This week I finished listening to “S-Town,” the latest buzzy podcast from the folks who brought us “This American Life,” and “Serial.” Like a trip to the all-you-can-eat buffet, it was great while it lasted but made me feel various degrees of queasy when it was all over, and least of all because of all the profanity. Released all at once in 7 episodes, the series took a deep dive into the secretive goings-on of a small town in Alabama and one of its most eccentric residents, John B. McLemore.
“S-Town” shows the sordid underbelly of the style of storytelling that “This American Life” pioneered. Journalist and host Brian Reed, along with his production crew, is a beguiling stylist of tales, weaving together red herrings, affecting detail, and superb audio. The crew creates credible, discrete chapters and compelling narrative arcs. They know the elemental power of human lives. And they feed upon them like vampires.
They know the elemental power of human lives. And they feed upon them like vampires.
When it seemed, in early episodes, like “S-Town” was going to be a true crime story or an expose of corruption in a small, Southern town or a treasure hunt or tales of the tragedies of people who find no outlet for their true selves or a deep exploration of the dying trade of clock-making, I admired the craft. But it gradually became clear that the central conceit of the series was to show off its technique at the expense of its content-rich subject.
Which is a shame, because the man and his town deserve better, even if the title of the podcast, with its dash representing a familiar 4-letter word, hints at John B. McLemore’s disdain for his hometown. Reed shows an admirable level of transparency and vulnerability as he comes to know John and his familiars. But he explores the real-life Southern Gothic environment with a hipster’s remove and sensibility, complete with an occasional grating upspeak. (There. I’ve shown my bias?)
This piece didn’t begin as a review of “S-Town.” It began as an appreciation for some of the detail that Reed mines and how it reflects some of the dislocation I see in the small town where I live and in many others. The most evocative detail comes in an aside, when Reed is talking with McLemore’s cousin, who shares the deprivations that McLemore’s mother has endured while her son was her caretaker. Among them – the windows to her bedroom were boarded up.
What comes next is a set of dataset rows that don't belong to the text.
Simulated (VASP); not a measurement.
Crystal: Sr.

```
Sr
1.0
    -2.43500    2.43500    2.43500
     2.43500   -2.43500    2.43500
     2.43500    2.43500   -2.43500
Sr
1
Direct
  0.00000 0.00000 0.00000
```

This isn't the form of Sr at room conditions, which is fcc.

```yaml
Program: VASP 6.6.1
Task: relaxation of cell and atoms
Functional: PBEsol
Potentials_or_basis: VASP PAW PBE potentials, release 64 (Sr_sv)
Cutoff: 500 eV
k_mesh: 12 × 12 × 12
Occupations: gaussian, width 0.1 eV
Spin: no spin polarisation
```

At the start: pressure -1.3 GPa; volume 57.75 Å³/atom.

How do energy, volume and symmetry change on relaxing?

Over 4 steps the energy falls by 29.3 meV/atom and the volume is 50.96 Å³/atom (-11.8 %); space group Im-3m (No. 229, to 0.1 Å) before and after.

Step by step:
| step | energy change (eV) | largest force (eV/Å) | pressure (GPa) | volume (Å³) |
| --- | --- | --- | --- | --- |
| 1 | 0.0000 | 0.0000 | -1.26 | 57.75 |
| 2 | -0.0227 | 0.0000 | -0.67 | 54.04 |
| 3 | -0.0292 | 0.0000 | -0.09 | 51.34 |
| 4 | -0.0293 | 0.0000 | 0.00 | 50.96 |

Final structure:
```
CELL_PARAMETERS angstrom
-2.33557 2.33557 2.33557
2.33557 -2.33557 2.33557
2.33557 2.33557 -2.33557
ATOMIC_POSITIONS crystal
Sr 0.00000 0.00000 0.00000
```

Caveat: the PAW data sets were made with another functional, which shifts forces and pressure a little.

In that visual, I find a resonance with all the dark, sweltering Southern homes and trailers I have been in through the years. Why do we block out the light? In a land of brightness and green, we are in darkness. “In the midst of life, we are in death; from whom can we seek help?” as the old funeral liturgy says.
We have honed the shape of stories and have tapped into the click-bait ways that they work in us.
I had hoped that this series might delve more deeply into the distortions that afflict so much of American life these days — the ways that our disconnection from the land and from each other produce such ugliness in places of such incredible beauty. To help us appreciate the deep currents shaping our misperception of the world around us. To indicate a longing for something beyond us.
But what “S-Town” does well is what we do well these days. We have honed the shape of stories and have tapped into the click-bait ways that they work in us. But we are not shaped by them. Our stories are too thin.